Miller also pointed out that the Las Vegas area has made big strides in water conservation but that plenty of work remains in the growing, drought-stricken desert metropolis.

Lake Mead, the source of about 90 percent of Southern Nevada’s water, is nearing its first federally declared shortage, which would slash Nevada’s allocation of Colorado River water next year.

To help conserve water, nearly one-third of all grass in Southern Nevada needs to be removed by the end of 2026 under a bill signed into law last month by Gov. Steve Sisolak.

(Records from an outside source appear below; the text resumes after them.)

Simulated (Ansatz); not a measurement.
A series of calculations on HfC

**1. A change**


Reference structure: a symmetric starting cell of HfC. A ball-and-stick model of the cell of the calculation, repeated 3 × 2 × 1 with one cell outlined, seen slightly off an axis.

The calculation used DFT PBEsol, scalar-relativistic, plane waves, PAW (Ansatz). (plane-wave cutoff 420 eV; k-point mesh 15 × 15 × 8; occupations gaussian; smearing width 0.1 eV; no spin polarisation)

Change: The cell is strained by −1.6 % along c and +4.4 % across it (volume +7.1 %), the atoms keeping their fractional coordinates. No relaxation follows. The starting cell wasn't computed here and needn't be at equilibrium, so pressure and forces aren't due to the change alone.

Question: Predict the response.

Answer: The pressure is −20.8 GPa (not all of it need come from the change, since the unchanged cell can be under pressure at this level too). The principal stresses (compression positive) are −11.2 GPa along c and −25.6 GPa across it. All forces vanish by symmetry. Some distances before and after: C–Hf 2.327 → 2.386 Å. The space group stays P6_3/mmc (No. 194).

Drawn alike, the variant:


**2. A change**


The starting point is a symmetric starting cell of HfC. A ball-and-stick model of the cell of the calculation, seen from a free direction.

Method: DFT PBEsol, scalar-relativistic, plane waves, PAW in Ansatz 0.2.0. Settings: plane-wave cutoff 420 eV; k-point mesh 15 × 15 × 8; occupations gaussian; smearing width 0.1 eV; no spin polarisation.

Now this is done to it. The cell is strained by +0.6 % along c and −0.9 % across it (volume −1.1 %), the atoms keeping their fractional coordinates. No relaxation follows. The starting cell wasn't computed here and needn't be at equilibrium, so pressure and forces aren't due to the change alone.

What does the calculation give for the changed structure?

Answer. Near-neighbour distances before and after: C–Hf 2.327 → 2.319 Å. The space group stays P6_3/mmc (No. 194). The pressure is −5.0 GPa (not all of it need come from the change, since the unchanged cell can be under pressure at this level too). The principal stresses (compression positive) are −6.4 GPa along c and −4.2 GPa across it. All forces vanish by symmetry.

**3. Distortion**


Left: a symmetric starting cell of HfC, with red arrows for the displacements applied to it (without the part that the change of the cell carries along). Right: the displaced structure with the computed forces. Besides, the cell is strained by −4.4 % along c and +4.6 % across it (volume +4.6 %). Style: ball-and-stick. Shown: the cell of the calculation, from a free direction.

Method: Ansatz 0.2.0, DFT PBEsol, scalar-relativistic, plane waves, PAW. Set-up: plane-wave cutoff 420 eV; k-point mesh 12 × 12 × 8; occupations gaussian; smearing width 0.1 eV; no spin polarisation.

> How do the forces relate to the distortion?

The measure prohibits Colorado River water distributed by the Southern Nevada Water Authority from being used to irrigate “nonfunctional turf” starting in 2027. The water authority has said this will include the grass between roads and sidewalks, in medians and in traffic circles, and decorative grass outside businesses and housing developments.

Whether the region has access to enough water for its projected growth depends on factors such as water conservation, climate change and per-capita usage, water authority spokesman Bronson Mack said.

The agency plans “for a variety of scenarios” related to such issues to help it anticipate and meet water demand “over the next half century,” he said.

Homebuilders and apartment developers are still buying desert tracts in Southern Nevada for new projects and are unlikely to deplete every available parcel anytime soon.

But no one has built a residential high-rise — an expensive way to cram a lot of residents onto a small plot — in the Las Vegas area for more than a decade, and the valley’s suburban sprawl is ringed by federal land, not privately owned parcels that would be easier for developers to purchase.

A sweeping lands bill that would protect 2 million acres for recreation and conservation in exchange for offering public land for development in Clark County has been promoted in the U.S. Senate but still faces hurdles to become law, officials said last month.